Although the Henry Hub winter strip added several cents following the above-average draw, it remains below the upcoming summer strip. Henry Hub future prices for the balance of the winter dipped below the summer 2020 strip even before peak winter demand starts as supply has outpaced demand by 6.1 Bcf/d so far this winter, doing little to reduce storage inventories, according to Platts Analytics.
The balance-of-winter Henry Hub strip last closed at $2.22/MMBtu. Meanwhile, the summer strip, April through October, averaged just higher at $2.23/MMBtu.
Even if the US experiences unseasonably cold winter weather in January and February, it will likely not be enough to offset the storage surplus and production gains. The weight of supply will also eventually erode any premium the 2020 summer strip currently holds compared to the balance of winter 19-20 strip.

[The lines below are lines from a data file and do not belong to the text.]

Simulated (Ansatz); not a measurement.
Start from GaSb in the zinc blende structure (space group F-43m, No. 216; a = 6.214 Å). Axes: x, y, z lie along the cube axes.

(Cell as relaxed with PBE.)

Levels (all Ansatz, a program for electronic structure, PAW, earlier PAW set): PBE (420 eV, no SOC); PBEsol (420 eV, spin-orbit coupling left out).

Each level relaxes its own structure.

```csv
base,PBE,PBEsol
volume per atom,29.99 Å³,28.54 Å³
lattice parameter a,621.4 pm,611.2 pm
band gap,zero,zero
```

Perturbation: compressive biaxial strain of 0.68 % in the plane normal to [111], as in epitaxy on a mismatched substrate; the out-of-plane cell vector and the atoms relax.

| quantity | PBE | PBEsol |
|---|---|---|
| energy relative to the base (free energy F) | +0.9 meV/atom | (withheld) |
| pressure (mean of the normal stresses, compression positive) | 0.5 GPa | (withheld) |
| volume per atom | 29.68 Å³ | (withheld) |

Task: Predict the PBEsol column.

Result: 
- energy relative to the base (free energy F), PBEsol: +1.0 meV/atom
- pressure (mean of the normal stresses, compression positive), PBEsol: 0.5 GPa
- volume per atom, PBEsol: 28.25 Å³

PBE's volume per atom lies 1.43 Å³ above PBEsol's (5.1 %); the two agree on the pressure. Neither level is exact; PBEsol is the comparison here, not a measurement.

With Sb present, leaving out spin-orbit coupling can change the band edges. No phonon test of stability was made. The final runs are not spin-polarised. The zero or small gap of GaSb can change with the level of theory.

An early forecast by Platts Analytics shows a net withdrawal of 92 Bcf for the week ending December 13, which is 20 Bcf less than the five-year average draw. It would flip the slight deficit to the five-year average to a surplus.
Total supplies for the week in progress are down 700 MMcf/d to average 96 Bcf/d, with a roughly 1 Bcf/d drop in onshore production in Texas and the Northeast partly counteracted by a rise in net Canadian imports.
Downstream, total demand is up 2.3 Bcf/d on the week to average 109 Bcf/d, with gains driven not only by higher home heating demand but also by a roughly 0.7 Bcf/d increase in LNG feedgas deliveries.
LNG feedgas demand has been hitting new highs in recent weeks on increased deliveries to the Cameron LNG and Corpus Christi LNG export terminals on the US Gulf Coast.